The earliest people to see Antarctica travelled on the expedition led by the Russian, Thaddeus von Bellingshausen, which on 27 January 1820 recorded the first known sighting. But Bellingshausen was unsure about his sighting and it was not until January 1831, that sealing captain John Biscoe circumnavigated the continent.
Sir James Clark Ross penetrated the pack ice which surrounds the continent for the first time in 1841 and sailed alongside the frozen land mass in his ships, Erebus and Terror. He gave the names of his two ships to two of Antarctica’s most prominent mountains which stand guard over the entrance to the area that was to be frequented by several British expeditions around Ross Island in the Ross Sea.
An international expedition, led by the Belgian, Adrian de Gerlache, took the ship Belgica deep into southern waters between 1897 and 1899. His ship became stuck fast in the ice in the Bellingshausen Sea off the Antarctica Peninsula, which extends like an outstretched finger from the continent up towards the tip of South America.
Reluctantly and with great trepidation, de Gerlache and his crew were the first humans to spend the winter in the Antarctic, where the sun vanishes for four months. The hardship, bitter cold and endless gloomy months of total winter darkness took a heavy toll on the crew. One man died and two others were declared ‘insane’.
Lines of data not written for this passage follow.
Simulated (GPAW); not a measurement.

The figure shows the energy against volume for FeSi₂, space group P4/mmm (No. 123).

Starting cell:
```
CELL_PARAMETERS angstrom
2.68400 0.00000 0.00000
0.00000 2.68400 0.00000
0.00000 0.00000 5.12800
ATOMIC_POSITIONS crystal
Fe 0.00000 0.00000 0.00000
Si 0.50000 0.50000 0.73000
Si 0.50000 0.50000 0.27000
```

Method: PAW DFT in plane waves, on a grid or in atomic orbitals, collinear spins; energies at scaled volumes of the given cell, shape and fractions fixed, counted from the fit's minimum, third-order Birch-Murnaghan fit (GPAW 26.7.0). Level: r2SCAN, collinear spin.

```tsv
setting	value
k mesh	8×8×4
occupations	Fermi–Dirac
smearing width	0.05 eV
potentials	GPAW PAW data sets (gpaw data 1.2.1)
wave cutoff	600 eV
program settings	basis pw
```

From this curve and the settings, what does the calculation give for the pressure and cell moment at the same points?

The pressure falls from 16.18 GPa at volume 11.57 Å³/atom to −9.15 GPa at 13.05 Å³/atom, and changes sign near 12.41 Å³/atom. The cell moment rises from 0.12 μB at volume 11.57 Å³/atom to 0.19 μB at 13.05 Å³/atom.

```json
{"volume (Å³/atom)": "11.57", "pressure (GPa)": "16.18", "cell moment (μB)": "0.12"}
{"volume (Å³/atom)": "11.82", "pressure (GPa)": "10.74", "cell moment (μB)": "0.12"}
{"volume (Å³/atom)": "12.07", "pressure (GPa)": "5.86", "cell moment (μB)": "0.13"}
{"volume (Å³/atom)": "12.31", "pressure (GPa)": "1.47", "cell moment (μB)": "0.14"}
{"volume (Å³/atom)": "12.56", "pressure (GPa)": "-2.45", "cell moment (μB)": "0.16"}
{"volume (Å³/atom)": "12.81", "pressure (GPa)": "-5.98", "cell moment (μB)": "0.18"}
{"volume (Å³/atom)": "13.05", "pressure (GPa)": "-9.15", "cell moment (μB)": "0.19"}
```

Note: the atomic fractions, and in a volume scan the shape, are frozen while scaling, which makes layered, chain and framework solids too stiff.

The survivors included a 25-year-old Norwegian, Roald Amundsen, and a 33-year-old American, Frederick Cook. Amundsen, the finest polar explorer of all time, would later complete the first ever navigation of the North West Passage across the frozen top of the North American Continent, and he would reach the South Pole a month before his ill-fated British rival, Captain Scott. Cook, a flawed but undeniably gifted character, would falsely claim until his dying day that he had beaten Robert Peary to become the first man to reach the North Pole.
The first landing on the Antarctic Continent outside the Antarctic Peninsula is thought to have taken place on 24 January 1895 when an eight-man party from the whaler, Antarctic, landed at Cape Adare. The identity of the first person to make the landfall has never been accurately established because of a series of disputes. But the naturalist, Carsten Borchgrevink, claimed to have leaped out of the rowing boat ahead of others to gain the honour of being first to place his feet on the Continent. Borchgrevink later went on to secure the significant distinction of leading the first expedition to deliberately overwinter in Antarctica.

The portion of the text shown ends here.